Disclaimer: You and your team may not suffer from the issues described here. If not, hats off to you! The following recommendations are just that, recommendations. They are techniques I’ve used and they worked. Use them as I describe or as a template to for you own solutions. It isn’t about being right or wrong, but being consistent. If you have a well functioning team, I’d love to hear about how you do it so please write me.
This is the first post in a series of unknown length. Even though I do have a structured document that I deliver to my teams, I don’t plan on following any specific path with these posts. The topics will most likely jump from post to post as I see fit.
In this post I want to talk about consistency. Every company I’ve been to has had this same exact problem. Development teams are fragmented (e.g. skill level, understanding of concepts/technologies). The two biggest issues I see with dev teams have are with vocabulary and tooling. Everyone has their own definition of what a ‘Model’ is and each one has their own favorite ORM.
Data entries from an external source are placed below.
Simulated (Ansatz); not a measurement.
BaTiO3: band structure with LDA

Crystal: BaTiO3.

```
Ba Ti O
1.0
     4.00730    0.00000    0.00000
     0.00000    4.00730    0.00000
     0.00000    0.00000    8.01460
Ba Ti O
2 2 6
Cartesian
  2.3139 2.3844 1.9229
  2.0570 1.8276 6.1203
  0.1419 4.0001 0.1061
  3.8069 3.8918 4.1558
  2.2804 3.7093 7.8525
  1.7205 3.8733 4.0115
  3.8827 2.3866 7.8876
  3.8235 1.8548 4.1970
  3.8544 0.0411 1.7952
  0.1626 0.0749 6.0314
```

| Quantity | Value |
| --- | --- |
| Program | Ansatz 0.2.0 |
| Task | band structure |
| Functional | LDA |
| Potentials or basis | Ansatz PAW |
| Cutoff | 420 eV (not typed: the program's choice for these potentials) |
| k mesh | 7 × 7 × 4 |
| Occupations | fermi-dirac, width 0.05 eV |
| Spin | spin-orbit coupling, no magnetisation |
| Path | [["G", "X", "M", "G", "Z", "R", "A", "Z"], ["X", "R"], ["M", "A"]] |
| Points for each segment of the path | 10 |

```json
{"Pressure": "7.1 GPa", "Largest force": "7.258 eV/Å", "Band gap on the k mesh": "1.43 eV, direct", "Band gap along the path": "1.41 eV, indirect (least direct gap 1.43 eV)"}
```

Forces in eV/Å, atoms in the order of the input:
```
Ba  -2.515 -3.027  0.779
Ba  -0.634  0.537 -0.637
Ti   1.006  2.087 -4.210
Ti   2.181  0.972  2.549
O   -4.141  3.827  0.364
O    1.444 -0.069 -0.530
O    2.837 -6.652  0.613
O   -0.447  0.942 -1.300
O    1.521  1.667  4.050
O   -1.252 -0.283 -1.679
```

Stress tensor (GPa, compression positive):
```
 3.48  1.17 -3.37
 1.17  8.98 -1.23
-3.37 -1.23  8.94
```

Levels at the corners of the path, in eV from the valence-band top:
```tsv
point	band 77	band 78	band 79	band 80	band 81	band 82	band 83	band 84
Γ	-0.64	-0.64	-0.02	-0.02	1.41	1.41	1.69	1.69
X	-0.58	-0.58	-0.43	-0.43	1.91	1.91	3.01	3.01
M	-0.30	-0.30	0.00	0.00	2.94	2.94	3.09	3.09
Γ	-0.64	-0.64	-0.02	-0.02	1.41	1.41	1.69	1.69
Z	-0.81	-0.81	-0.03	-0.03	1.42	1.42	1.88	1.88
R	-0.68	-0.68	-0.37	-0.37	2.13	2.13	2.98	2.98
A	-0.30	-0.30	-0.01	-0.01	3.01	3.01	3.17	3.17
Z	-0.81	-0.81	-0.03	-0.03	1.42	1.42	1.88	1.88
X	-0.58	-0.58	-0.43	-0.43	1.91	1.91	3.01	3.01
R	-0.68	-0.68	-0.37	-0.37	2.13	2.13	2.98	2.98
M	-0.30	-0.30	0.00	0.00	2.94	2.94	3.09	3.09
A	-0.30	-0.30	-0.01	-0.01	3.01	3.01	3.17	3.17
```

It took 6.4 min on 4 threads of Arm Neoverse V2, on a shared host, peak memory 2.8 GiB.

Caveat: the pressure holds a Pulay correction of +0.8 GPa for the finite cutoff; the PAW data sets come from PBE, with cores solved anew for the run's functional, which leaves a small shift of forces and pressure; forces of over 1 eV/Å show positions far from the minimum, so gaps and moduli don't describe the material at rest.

This might seem silly. It might sound outright stupid but it’s a common problem and it’s also a productivity killer and cause of code related problems. Even I have been a victim of this. I was discussing a problem and potential solution with a team member. We were going in a loop and getting no where except frustrated. I was about to just give up and walk away when I realized something. He was talking about the same thing I was, except he was using a different term. I asked him to define his term and the definition he gave me was the same definition for the term I was using. Had we both used the same term with the same meaning behind it, we would have come to an agreement and saved 30 minutes of frustration. The argument may as well have been,
“No, I agree!”
“Nuh uh, I agree!”
Another issue with vocabulary is management!!! They love to use words they think they understand but really don’t. This leads to confusion all around, with us and them. It’s a lose-lose situation.
How to standardize
Create a list of terms and their definitions. Pass it around to the team and have them review it, discuss it and make changes/additions based on feedback. The key here is not for technical accuracy, only to bring everyone up to the same understanding so that there is no longer a language barrier. Once everyone agrees on which terms mean what, stick to them!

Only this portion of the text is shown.